Monday, October 17, 2011

Pumpkin Pecan Bread

     Fall is without a doubt my favorite season.  I love the cool weather and the warm colors.  I could stay outside all day.  And I love pumpkins.  Every autumn I think about my buddy Keri and pumpkin spice coffee.  Keri is a pumpkin spice coffee fan, fiend, and freak!  Several years ago we went to the Texas Renaissance Festival (really fun festival if you can ever get there), and that's when I learned about Keri's pumpkin spice coffee addiction.  When we stopped to fill up the rental car before returning it, Keri had to go in to see if they had pumpkin spice coffee.  While she was in the service station's snatch and grabbit store, we decided to move the car and hide it on her.  (Okay - it was my idea but everyone went along with it, including her hubby.)  Every time Keri would come out of one door, we would move the car to the other side.  The people in the store thought she was psycho running back and forth through the store from one door to the other.  Some how we all found this a lot funnier than she did.

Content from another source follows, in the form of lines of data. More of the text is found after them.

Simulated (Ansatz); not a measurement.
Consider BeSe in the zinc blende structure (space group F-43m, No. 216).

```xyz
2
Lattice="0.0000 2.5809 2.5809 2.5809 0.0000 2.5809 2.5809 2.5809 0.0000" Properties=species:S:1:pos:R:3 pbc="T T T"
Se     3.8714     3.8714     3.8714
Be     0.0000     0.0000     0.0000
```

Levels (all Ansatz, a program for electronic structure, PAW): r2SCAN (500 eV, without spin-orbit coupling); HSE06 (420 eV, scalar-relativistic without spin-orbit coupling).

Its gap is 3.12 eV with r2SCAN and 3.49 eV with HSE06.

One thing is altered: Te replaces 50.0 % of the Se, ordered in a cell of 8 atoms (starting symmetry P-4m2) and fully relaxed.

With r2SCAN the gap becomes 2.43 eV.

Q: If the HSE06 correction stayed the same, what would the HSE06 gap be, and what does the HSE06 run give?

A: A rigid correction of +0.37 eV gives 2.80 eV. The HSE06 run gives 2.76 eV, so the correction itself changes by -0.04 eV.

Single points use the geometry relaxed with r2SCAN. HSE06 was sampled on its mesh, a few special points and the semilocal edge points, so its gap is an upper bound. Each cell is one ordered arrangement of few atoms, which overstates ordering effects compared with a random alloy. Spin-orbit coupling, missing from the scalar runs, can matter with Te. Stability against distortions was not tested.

      But this is supposed to be about bread.  I refer to my life before Hurricane Katrina as my past life.  In my past life I had a bread machine and several bread machine cookbooks.  One of the books had a recipe for Pumpkin Pecan Bread.  The recipe is for a hearty loaf with minimum spice and sugar.  The flavor really comes from the pumpkin and the pecans.  Here I go again - off on a tangent.  I grew up in New Orleans East when it was called Little Woods.  I lived on Hayne Blvd before there was a levee or a four lane paved road.  Lake Pontchatrain was across the street where I spent many a summer time swimming, fishing, and crabbing.  We had two pecan trees in the back yard that were planted by my pawpaw when I was very young.  It was not until I was teenager that we actually started getting pecans.  We would gather up the pecans, and my mother would sell what we would not use.  One year she had a Schwegmann's bag full of pecans on the carport.  A couple of days later the bag was half full.  I am sure the squirrels thought they had found nirvana.  They had been stealing her pecans.  Back to bread. My husband scanned the Pumpkin Pecan Bread recipe for me, so it survived Katrina, but the bread machine did not. I did not replace my bread machine after the hurricane and will not.  My quandary was how do I convert the recipe from bread machine to traditional oven baked.  All I can say is the internet is a wonderful thing.  I searched around and found what I needed.  The bread was just as I remembered it - flavorful, moist, fragrant, and delicious.  We enjoyed it fresh from the oven and toasted for breakfast, however, sliced about an inch thick it made killer French toast.  I had my  French toast with powdered sugar, but Wayne assured me it was equally good with warm maple syrup.  Even if you don't bake your own bread, buy a loaf of store bought seasonal bread, slice it up nice and thick, and turn it into your own special weekend French toast.